Washington, DC – Congressman Tom Lantos (D-CA), Chairman of the House Foreign Affairs Committee, today introduced a bill to step up U.S. diplomatic efforts to combat the scourge of human trafficking worldwide.

Lantos co-authored the William Wilberforce Trafficking Victims Protection Reauthorization Act of 2007 (H.R. 3887) with Rep. Chris Smith (R-NJ) and Judiciary Committee Chairman John Conyers (D-MI). Nine other House members are original co-sponsors of the bill, which is named for the parliamentarian whose work led to the abolition of slavery in the British Empire in the early 19th Century.

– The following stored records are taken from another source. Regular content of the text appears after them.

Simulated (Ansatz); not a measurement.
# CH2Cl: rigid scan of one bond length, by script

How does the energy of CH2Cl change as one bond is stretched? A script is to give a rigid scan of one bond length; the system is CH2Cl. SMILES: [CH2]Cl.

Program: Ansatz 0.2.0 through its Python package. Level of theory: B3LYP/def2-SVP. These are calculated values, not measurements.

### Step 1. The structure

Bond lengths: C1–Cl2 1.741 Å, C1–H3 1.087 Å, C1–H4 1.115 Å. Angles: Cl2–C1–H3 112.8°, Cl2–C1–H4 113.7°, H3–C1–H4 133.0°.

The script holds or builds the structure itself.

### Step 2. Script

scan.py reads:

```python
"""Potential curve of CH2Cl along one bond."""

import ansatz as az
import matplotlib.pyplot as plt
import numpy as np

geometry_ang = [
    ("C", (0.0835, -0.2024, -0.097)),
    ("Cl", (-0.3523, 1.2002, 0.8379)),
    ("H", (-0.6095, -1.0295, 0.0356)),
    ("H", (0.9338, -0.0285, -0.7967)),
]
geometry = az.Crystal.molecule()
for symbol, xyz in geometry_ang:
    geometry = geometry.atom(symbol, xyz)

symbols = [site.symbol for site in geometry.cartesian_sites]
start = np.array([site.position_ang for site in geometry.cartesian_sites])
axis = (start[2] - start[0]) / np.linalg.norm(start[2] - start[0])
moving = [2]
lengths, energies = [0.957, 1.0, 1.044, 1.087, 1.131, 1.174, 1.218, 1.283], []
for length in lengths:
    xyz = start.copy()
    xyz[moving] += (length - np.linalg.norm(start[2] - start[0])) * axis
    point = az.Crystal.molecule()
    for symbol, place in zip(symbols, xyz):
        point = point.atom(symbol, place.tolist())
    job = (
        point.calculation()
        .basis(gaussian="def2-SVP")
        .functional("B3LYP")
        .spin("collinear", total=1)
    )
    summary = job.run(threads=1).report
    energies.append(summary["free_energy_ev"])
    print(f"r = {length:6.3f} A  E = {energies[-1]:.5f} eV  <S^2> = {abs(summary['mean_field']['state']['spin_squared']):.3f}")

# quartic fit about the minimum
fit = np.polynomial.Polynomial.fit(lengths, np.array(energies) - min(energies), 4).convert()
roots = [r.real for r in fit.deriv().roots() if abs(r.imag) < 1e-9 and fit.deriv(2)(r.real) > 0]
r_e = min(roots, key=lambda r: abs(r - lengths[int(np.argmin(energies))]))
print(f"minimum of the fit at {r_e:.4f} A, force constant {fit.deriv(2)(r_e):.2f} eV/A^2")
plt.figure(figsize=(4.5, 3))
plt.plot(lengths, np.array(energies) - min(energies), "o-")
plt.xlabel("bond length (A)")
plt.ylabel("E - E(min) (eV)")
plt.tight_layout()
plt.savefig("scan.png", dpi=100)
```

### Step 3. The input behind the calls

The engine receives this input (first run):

“This legislation addresses the fundamental right of every human being to live in freedom and safety,” Lantos said. “More and more countries are failing to make any effort at all to combat human trafficking. Many of them are at the same time seeking to improve their relations with the United States. We should be sure they understand that doing so will require demonstrating a shared interest in wiping out slavery and trafficking in our times.”

The legislation requires a comprehensive analysis of trafficking data to yield new information about where victims are going and how to free them. It also provides help for countries to inspect locations where forced labor occurs, to register vulnerable populations and to provide more protection to foreign workers. It ensures that U.S. assistance programs are both transparent and effective, and it urges the Administration to work with other countries to reach agreements between labor exporters and labor importers so that vulnerable workers have more, rather than less protection. Within the United States, H.R. 3887 offers additional protections for victims, takes steps to prevent the trafficking of children, and ensures that foreign labor recruiters do not engage in modern-day slavery.

“The United States has taken the lead in protecting victims of trafficking, who are primarily young women and children,” said Congressman Chris Smith (R-NJ). “This bill will mark the third reauthorization of the landmark Trafficking Victims Protection Act of 2000 and will help the US expand our leadership role in the global effort to end this horrific form of modern-day slavery.”

"I am committed to making the Thirteenth Amendment’s guarantee of freedom a living promise for the modern era," Conyers said. "Cases of modern slavery can happen anywhere – some have even been uncovered in my hometown of Detroit. This bill creates strong criminal tools and compassionate victim protection programs, both here and overseas. I am proud to be able to work with Chairman Lantos and such a passionate anti-slavery activist as Chris Smith to attack this practice head-on."

According to the International Labor Organization, traffickers move between 700,000 and 2 million women and children across international boundaries every year, mainly for the purpose of serving the sex trade. In addition, an almost equal number of men, women and children are trafficked each year for the purpose of forced labor in slave-like working conditions. In the United States, forced laborers have turned up most often in agriculture, domestic service, sweatshops and in restaurants and hotels. To raise awareness of these staggering numbers, the European Union has designated today, October 18, as “Anti-Trafficking Day.”

At a Foreign Affairs Committee hearing on human trafficking this morning, members heard testimony from a young Tanzanian woman who had been forced to work without pay for four years for a diplomat from her country working at the embassy in Washington.

“We were all moved by the experiences of the courageous young woman who told us today of how she was forced to work in atrocious conditions for zero pay,” Lantos said. “Her tragic story should inspire all of us to do everything in our power to put an end to the disgrace of human trafficking around the globe – and starting in our own back yard.”